Choosing a backcountry campsite ultimately comes down to three things: Safety, Leave No Trace and Comfort. I’ll break them down here, as well as give some tips so you always find a good campsite.
There are a lot of things which can go wrong when backcountry camping. But smart campers don’t let this scare them. Instead, they take basic precautions to prevent injuries and accidents. Avoid pitching in these areas when choosing a campsite and you’ll be safe.
- Cliffs and steep slopes: There is a high risk of rock falls and avalanches in these areas. If it rains, you’ll also get pelted by large sheets of water coming off the cliff.
- Gorges: Flash flooding is a serious risk in gorges.
- High water mark: If you are near a body of water, note the high water mark and stay well above it.
- Depressions, valleys and other low-lying areas: Water tends to accumulate here, which can flood your tent.
- Trees with dead branches: Also known as “widowmaker trees,” these can fall on your tent and kill you.
Leave No Trace
This principle is all about leaving the least impact possible on nature. It also means not bothering other campers in the area. To follow this principle when choosing a campsite:
- Always choose existing campsites: If there is an existing campsite, use it!
- Pitch on sandy or compact ground: If no campsite exists, choose sandy or compact ground.
- Avoid fragile areas: Don’t pitch your tent on top of fragile ecosystems such as alpine meadows.
- Stay 200 feet from water sources: The plantlife around water sources is fragile. You also don’t want to block access to the water for wildlife.
- Also stay 200 feet from trails: This way you won’t bother other campers or hikers.
*Exceptions to the 200 feet rule: If there is an existing campsite near a body of water (but still safely above the high water mark) or by the trail, use it! It’s better to break the 200 feet rule than make a new campsite.
Comfort is the last thing to consider when choosing your campsite. You’ll mostly want to pay attention to the wind (listening to your tent flap around does not make for a good night’s sleep!). Try to find natural wind breaks, such as clusters of trees, to pitch next to. If shade is important to you, pay attention to where the sun will be in the daytime and evening and pitch accordingly.
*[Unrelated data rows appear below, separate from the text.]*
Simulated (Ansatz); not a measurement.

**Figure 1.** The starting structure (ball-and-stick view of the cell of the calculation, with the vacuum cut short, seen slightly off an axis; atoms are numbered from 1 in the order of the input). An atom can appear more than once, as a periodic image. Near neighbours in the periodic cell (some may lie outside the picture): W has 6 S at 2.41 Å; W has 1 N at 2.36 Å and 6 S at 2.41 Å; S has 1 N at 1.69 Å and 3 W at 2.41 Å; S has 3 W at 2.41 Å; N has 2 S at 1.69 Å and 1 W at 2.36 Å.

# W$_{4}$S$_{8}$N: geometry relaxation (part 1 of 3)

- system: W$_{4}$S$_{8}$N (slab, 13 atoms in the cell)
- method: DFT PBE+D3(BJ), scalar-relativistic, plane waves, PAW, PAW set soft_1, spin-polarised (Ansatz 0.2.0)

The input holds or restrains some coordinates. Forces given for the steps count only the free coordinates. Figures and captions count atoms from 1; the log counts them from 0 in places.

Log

- Give yourself plenty of time. Finding a good backcountry campsite can be very difficult. Make sure to budget at least an hour to find camp. If you find a good spot at the start of that hour, pitch right away. Don’t keep hiking in hopes that you might find a better spot.
- Put gear down and take a quick walk around. I’ve made the mistake of pitching my tent at a good-enough campsite, only to find a much better site just 100 feet away. I’ve since learned to scout out the area a bit instead of pitching immediately.